At the core of our quantitative approach is a new way to understand the impact of each data element on a business’ key performance indicators (KPIs).
Before we can get there, however, we need the ability to quantify all the different types of data within an organization — including both its data assets and liabilities. My company has created a proprietary method for doing so — a veritable “Rosetta Stone” that allows us to use a single language to describe text, numeric and alphanumeric data. This allows us to analyze all of an organization’s data through a single lens — an incredibly powerful perspective for understanding how data changes from day to day.
To explain how this works, imagine a single piece of data (data value) in a single data element, in a single data store — for example, the word “Dave” in a data element called customer first name, that lives in a table of a data warehouse. We’re able to break that data into its component pieces by looking at the geometric dimensions of each character, which enables us to look very quantitatively — and ask lots of interesting questions about the data value.
We can then aggregate that data value and create a dimensional shape for the value of “Dave.” In addition, we can aggregate it with all the values of all the other names in that field, in every instance across the enterprise. This process can be replicated again and again, to eventually visualize the vast amount of changes that occur in an organization’s data on any given day.
This ability is analogous to being able to go down to the scale of a molecule and break it into its individual atoms … even its sub-atomic components.
This gives us an ability to measure, in a highly precise way, the extent to which individual pieces of data change from day to day, and also aggregate them into larger and larger groups, mapped to the particular records, columns and tables.
Next we track how those individual shapes change over time, and measure the degree of volatility, as illustrated in Figure 1. We call this measurement of data the supply and demand volatility index (SDVI), and it can provide game-changing insights. By tracking the SDVI over time, we can create an index for each data element (see Figure 2) — similar to an index of a single company on the stock market.
We can then model each data element’s SDVI against changes in the most important overall KPIs used to run the business — whether they measure sales leads, marketing and campaign results, or other data. As a result, we get real-time insights into which types of data have the strongest alignments with critical KPIs. This provides a model to project impacts to Profit & Loss (P&L).
The next step is to conduct a regression analysis based on the relative strengths of those alignments or relationships. In Figure 3, we’ve created a heat map listing the most essential overall business KPIs on the left-hand column and the volatility indices for various data elements across the top, and color-coded the relationships according to the strength of the correlation.
The process I’ve described here allows an organization to track the volatility in not only one particular data element (and all its dozens or even hundreds of instances in the organization’s various spreadsheets and databases), but also in every one of its hundreds or thousands of data elements.

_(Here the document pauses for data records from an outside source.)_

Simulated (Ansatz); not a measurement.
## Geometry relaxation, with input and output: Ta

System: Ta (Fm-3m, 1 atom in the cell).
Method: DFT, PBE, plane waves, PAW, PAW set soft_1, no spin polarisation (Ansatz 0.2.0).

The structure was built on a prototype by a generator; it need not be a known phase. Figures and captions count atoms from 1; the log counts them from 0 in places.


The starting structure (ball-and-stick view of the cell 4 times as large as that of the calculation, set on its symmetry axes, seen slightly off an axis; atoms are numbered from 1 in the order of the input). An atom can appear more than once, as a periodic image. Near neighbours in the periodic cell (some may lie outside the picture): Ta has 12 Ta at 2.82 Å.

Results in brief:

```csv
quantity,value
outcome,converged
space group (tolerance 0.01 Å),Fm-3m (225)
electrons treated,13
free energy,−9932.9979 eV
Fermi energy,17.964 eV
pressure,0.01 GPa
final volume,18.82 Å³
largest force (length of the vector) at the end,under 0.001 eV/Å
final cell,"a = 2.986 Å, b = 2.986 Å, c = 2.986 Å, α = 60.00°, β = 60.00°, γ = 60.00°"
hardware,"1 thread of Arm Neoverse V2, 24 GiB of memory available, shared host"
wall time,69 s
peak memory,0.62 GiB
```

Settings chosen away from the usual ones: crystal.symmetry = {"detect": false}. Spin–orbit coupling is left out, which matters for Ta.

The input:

Then, by analyzing and comparing that volatility with the changes in the organization’s business KPIs over the same time period, business leaders can identify, at a granular level, which data assets can potentially have the most positive impact on future value. Even more powerful insights can be gained by modeling the impact on P&L of various “what if” scenarios. For example, what would be the impact if the current state of data were enhanced (that is, by improving quality, deepening understanding, or increasing supply, etc.).
For the CEO, knowing which of their organization’s data assets and data liabilities have the strongest correlations with KPIs is huge. Now they can say, with statistical proof, that if we enrich these particular data elements — whether by improving their quality, buying more of the same type of data, or other approaches — we should have a positive impact of x percent on revenue (or conversely, drive down costs by y). In short, they’re able to calculate how changes to the current state existence of specific data elements will positively impact future values for the firm.